The sides are embossed with geometric and other motifs including lizards, birds, and a padlock. The decoration on the cover is divided into nine squares each of which is decorated with an animal including a coiled snake and birds. One square has a flower motif.
A similar example is illustrated in Cole & Ross (1977, p. 64).
Forowa production is likely to have stopped by the 1920s.
There are no significant copper deposits to make brass in Ghana, so the brass and copper used was imported either from European coastal trade or via trans-Saharan trade, either in sheet form already, or in metal manilas that were then melted and beaten by native metalworkers.
The Akan are a broad group largely based in Ghana of which the Asante (Ashanti) are a sub-group. Much of the wealth of the Akan came from trade in gold dust. They sourced the gold dust by panning the rivers for gold and by sluicing soil known to hold gold dust. The fact that most of the gold found in Akan lands was in the form of tiny particles (rather than say nuggets or seams) meant that a whole range of implements and containers adept at handling and storing gold dust were evolved. The gold dust was sold to traders from outside the region but also was used as a currency among the Akan.
Most forowa seem to come from the Asante regions of northern rather than southern Ghana and so probably are the work of Asante metalworkers.

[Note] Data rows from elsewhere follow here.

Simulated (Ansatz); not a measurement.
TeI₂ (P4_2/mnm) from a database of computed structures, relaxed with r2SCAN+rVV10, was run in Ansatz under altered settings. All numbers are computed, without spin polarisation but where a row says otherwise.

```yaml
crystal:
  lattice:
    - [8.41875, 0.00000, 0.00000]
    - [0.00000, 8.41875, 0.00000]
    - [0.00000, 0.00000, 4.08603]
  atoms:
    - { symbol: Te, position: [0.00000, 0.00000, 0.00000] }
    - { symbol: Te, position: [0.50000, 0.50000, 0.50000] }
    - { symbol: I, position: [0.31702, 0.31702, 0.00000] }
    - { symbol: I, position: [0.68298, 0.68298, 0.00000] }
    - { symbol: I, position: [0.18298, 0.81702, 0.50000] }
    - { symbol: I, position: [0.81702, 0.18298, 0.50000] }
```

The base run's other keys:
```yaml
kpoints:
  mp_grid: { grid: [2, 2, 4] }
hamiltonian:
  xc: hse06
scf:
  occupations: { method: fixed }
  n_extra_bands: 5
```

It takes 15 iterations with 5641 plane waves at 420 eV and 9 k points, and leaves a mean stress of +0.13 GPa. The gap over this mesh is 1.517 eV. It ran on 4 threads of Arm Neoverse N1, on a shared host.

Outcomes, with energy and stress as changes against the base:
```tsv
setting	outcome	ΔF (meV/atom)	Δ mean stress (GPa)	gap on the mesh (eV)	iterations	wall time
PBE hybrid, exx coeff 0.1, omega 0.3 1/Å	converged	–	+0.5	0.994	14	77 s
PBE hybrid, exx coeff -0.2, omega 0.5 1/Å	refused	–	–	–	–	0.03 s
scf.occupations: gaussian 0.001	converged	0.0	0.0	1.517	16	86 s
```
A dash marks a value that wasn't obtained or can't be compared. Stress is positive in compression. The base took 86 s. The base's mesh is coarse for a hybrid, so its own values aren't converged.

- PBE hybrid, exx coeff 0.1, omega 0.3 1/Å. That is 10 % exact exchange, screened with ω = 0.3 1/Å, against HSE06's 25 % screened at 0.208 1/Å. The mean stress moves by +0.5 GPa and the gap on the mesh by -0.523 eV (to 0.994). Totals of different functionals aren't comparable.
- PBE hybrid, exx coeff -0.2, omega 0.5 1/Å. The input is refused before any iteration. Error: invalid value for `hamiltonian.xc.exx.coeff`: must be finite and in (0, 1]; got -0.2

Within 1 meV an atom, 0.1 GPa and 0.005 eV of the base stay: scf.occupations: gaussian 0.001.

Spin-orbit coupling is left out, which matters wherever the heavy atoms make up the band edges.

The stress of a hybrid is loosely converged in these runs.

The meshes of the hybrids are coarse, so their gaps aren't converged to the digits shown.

The forowa container here is in excellent condition with clear and obvious age.
References
Cole, H. M. & D. H. Ross, The Arts of Ghana, Regents of the University of California, 1977.
Falgayrettes-Leveau, C., et al, Ghana: Hier et Aujourd’hui/Yesterday and Today, Musee Dapper, 2003.
Phillips, T., African Goldweights: Miniature Sculptures from Ghana 1400-1900, Edition Hansjorg Mayer, 2010.
Walker, R.A. (ed.), The Power of Gold: Asante Royal Regalia from Ghana, Dallas Museum of Art, 2018.